When I was young, we moved from Australia to England. I started primary school a little late, which made me “the different one” in class.

That sense of difference leaves you with a choice: you either adapt quickly to fit in, or you lean into it and let it become a defining part of your identity.

For me, the adaptation came first. My accent shifted from Australian to English almost overnight. Kids are chameleons like that. But something else happened too: my Australian-ness actually solidified. Even though I sounded like everyone else, I carried this inner sense of being “the Australian kid in England.”

It became a running joke, as a dual national, you can’t win. You’re too Australian to be fully British, and too British to be fully Australian. When the cricket or rugby came around, I’d get grief no matter who lost. Maybe that’s why I’ve never had much interest in the Ashes.

Britishness vs Australianness

On the surface, Brits and Aussies aren’t worlds apart. But spend time in both cultures and you notice subtle differences.

  • Stereotypes: Brits are often seen by Australians as posh, while Brits see Australians as laid-back. Both caricatures fall apart pretty quickly once you scratch beneath the surface.

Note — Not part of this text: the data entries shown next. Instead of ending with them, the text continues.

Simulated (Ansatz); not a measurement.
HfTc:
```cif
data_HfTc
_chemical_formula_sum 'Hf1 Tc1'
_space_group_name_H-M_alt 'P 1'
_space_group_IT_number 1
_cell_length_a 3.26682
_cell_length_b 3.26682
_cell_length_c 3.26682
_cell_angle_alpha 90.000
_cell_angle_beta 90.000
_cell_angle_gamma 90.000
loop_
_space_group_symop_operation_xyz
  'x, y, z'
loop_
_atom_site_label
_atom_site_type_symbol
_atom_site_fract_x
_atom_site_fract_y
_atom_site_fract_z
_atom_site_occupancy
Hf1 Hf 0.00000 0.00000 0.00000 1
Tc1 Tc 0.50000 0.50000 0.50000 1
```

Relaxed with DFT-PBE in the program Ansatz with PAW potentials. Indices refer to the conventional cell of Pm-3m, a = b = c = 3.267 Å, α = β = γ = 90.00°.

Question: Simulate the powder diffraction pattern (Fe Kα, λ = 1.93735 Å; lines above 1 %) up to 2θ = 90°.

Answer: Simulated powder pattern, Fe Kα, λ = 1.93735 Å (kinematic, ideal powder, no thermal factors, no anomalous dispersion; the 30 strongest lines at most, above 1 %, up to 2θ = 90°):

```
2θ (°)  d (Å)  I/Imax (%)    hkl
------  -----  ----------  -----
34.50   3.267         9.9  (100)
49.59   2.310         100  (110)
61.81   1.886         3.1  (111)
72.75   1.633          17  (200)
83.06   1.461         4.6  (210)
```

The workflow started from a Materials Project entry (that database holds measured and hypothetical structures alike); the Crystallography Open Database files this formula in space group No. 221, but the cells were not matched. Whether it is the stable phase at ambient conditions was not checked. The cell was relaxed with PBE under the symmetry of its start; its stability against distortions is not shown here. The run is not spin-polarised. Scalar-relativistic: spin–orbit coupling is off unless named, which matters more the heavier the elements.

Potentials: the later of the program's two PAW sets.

  • Regional quirks: The differences between southern and northern England are probably as wide as those between southern England and Western Australia.

  • Geography and lifestyle: Perth is the most secluded city in the world, surrounded by desert and ocean. Mining and cattle ranching shape much of the culture in Western Australia, with fly-in fly-out miners spending weeks away at a time. In Britain, life feels more condensed, less rugged, more influenced by history and proximity to Europe.

  • Beach culture: In Australia, everyone lives on the edges of the continent, so the beach is never far away. Of course you spend your time there. Swap the coastline of Perth for the Solent and it’s a very different weekend.

Still, when you boil it down, people are just people. Move the UK’s population to Australia, and the same behaviours would emerge – just with more sand in their shoes.

Family Identity

My Mum, despite being British, spent a lot of time in Australia and “gets it” when it comes to Aussie culture. My Dad, Australian through and through, has lived half his life in England but remains unmistakably Aussie.

So does nationality actually matter?

In my case, it gave me a cultural dual lens. I totally understand both British and Australian culture, but more specifically, I understand southern English and West Australian culture. Sometimes, those feel as different from each other as Southampton does from Liverpool.

It also means I have a strong sense of place.

I feel tied to Southampton and Hampshire, but equally to Perth and the wild expanses of Western Australia. When people tell me they’ve “been to Australia” and only mean Sydney or Melbourne, I can’t help but feel they’ve missed the whole point.

My Australia is Perth, the suburbs, and the outback beyond the Kimberley.

Pride Without Nationalism

Being a dual national taught me pride without the chest-beating nationalism.

I’m proud to be both British and Australian, but I don’t wear that pride in a territorial or exclusionary way.

It’s also made me sceptical of xenophobia and simplistic immigration debates. I don’t think anti-immigration policies benefit economies or societies, but I also understand that resources and space in a country’s borders is finite. Identity and belonging aren’t straightforward; they’re messy, complex, and always personal.

What This Taught Me About Marketing

All of this might feel far from marketing, but there’s a clear connection.

Identity is layered and nuanced. On paper, I’m “male, born in Australia, now living in the UK.” But that barely scratches the surface of who I am.

Marketers rely on segmentation; like demographics, geographics, psychographics to refine their audience and use budgets effectively. And yes, it’s discriminatory by design.

You exclude to focus. But it’s also dangerously reductive.

Being a dual national has taught me that what you see on paper rarely captures the full picture. Behind every demographic tag is a web of history, culture, and contradiction. As Philip Kotler himself has argued, segmentation is a useful tool but never the full story. Real marketing impact comes when you see people as more than data points.

Final Thoughts

Growing up as a dual national didn’t make me exotic or unusual on the outside; I look no different to my British or Australian peers. But on the inside, it shaped my perspective.

It taught me that identity is complex, that stereotypes crumble under scrutiny, and that national pride doesn’t need to slip into nationalism. Most importantly, it gave me a sensitivity to nuance – a skill that’s invaluable in marketing as much as in life.

TL;DR:

Being a dual national gave me a unique view of identity. It made me more culturally aware, sceptical of stereotypes, and proud without being nationalistic. For marketers, the lesson is simple: segmentation and demographics only ever tell part of the story — people’s identities are always more layered than the data suggests.